How do multi-round tourneys work?

So with these Correspondence/Multi-Day tournaments, how do multiple rounds work when the numbers don't mesh?

I would think that the numbers would need to mesh to be a legit tournament.  No?

For example:  If you had the setting 6(1) --> 2, then I would think you'd have to run either a 6-player, 18-player, or 54-player tournament.  With 54, you have 9 sections of 6, with in each case 2 advancing.  That's leaves 18 remain for round 2.  2 from each of the 3 sections would mean 6 for round 3.

But what I see a lot of is stuff like 34/96, 6(1) --> 2.  How on earth would this work?

You'd have 16 sections of 6 the first round.  Fine!

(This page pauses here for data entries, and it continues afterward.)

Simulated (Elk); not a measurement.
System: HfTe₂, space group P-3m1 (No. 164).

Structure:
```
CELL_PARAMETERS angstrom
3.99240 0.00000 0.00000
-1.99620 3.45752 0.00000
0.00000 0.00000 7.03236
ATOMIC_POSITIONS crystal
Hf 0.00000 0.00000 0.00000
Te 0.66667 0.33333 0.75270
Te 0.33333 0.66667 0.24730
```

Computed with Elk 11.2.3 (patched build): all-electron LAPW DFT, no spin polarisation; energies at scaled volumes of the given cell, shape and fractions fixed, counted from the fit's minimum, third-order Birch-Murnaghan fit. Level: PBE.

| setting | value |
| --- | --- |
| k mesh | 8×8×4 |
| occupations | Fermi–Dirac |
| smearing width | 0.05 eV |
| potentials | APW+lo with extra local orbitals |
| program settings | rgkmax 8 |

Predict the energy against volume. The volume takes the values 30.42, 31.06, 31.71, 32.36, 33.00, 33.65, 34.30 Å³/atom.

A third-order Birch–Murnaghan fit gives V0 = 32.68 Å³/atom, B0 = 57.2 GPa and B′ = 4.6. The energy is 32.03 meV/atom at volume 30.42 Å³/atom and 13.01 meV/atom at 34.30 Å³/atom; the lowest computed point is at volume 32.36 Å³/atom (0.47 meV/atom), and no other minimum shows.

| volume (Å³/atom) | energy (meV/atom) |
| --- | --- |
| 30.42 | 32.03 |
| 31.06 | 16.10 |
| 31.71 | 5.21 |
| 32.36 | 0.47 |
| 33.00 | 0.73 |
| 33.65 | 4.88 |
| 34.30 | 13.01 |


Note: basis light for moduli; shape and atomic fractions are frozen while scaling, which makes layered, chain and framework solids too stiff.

But then, if you have 2 from each section advance, that's 2 times 16, or 32.  32 doesn't divide by 6 evenly, so you end up with 5 sections of 6, and 2 odd men out.  WTF?

Same thing would happen with another I've seen, 50 players with a setting of 10(1) --> 3, and so 5 sections of 10, 3 advancing from each leaves you with 15 players, not a number divisible by 10.

Just doesn't make sense.  How would this ever work?

One would think ones like 12(1) --> 2 with 72 players, 12(1) --> 3 with 48 players, 12(1) --> 4 with 36 players, 10(1) --> 1 with 100 players, 10(1) --> 2 with 50 players, 8(1) --> 1 with 64 players, 8(1) --> 2 with 32 players, 6(1) --> 1 with 36 players, 6(1) --> 2 with either 18 or 54 players, 6(1) --> 3 with either 12, 24, 48, or 96 players, or many combinations with 4 or 2 per section would be the only ways that work.

bump

@OP: If you are referring to Chess.com Online Tournaments, then the groups are simply allowed to be uneven, as in this example.

If you are referring to true correspondence-chess tournaments not necessarily affiliated with Chess.com or other websites, then I cannot conclusively say how they are handled.

I hope that helps at least a little bit. If I don't understand you correctly, then I would be grateful for further clarification.

Was referring to Chess.com.  Thanks.

This leaves more questions for me.  Common sense tells me that the fairest solution to a potential spread in the group number for advanced rounds is to find the smallest spread proximate to that group number.  So for example, 6(1)-->2 with 42 players, there are 7 groups.  2 advance from each group.  Would  the advanced round include 2 groups of 7, or 2 groups of 5 and 1 group of 4? It would seem that 2 groups of 7 is a more equitable arrangement. If there is a spread between groups in the advanced round, how is it determined who is included in the larger/smaller group?  Is there any advantage given to the members in the group with the higher number of members, since they are given a bigger challenge to advance?